IMF 'scheme' for debt relief
The world's leaders gathering in Germany this week for the Group of Eight meeting will consider several proposals to ease the debt burden of poor countries. One proposal being promoted by the International Monetary Fund (IMF) and the US Treasury Department is to sell off a portion of the IMF's huge gold reserves to finance debt relief.
The need for debt relief has never been greater. Each man, woman, and child in the third world owes about $400 to the West, a sum greater than what many of them make in an entire year.
Sub-Saharan Africa owes $224 billion, 80 percent of the region's GNP, and pays out more in debt repayments a year than it receives in aid. The social and environmental consequences of this reverse flow of money are staggering.
Since creditors demand US dollars or other "hard" currencies, countries must export their way out of debt by accelerating the exploitation of their natural resources. Debt also diverts scarce resources from development needs such as health centers and schools.
In 1996 the World Bank and IMF announced a bold new initiative to reduce the debt of poor countries. Yet three years later, only three countries, Bolivia, Uganda, and Guyana, have actually received any debt relief. And a recently leaked report by the institutions pointed out what many had already suspected: Their much-vaunted plan to reduce debt may instead actually be increasing the amount that some countries pay.
The IMF, with the support of the US Treasury Department, now proposes to sell a portion of its huge gold reserves (currently worth $29.25 billion) to finance debt relief. On the face of it, it merits support. But, as with most such proposals, the details are the problem.
While the IMF is ostensibly asking permission to fund debt relief, only a small portion of the proceeds would go to debt relief. The bulk of the money would go to expand the IMF's Enhanced Structural Adjustment Facility (ESAF). ESAF provides low-interest loans to poor countries. But in order to access these funds, countries must agree to implement the harsh austerity programs that have proven to be catastrophes in countries such as Russia and Indonesia.

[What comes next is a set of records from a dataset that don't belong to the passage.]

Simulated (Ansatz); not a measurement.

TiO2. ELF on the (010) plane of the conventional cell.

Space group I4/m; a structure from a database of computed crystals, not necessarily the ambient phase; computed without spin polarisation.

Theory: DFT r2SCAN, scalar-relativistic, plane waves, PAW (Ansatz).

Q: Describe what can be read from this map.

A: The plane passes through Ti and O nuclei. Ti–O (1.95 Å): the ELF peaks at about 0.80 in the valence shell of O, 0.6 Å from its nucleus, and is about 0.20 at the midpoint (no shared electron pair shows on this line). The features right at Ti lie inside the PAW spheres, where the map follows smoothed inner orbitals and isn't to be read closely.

Using IMF gold sales to fund ESAF would make the program self-financing and remove it from congressional scrutiny, thereby eliminating leverage for badly needed IMF reform. In essence, the IMF and the US Treasury Department are holding debt relief hostage to a permanent ESAF. It would be the height of cynicism if an effort to provide debt relief to the poor was instead hijacked by an institution whose policies helped precipitate the crisis in the first place.
*Jesse Jackson Jr. is a Democratic Congressman from Illinois. Brent Blackwelder is president of Friends of the Earth, in Washington.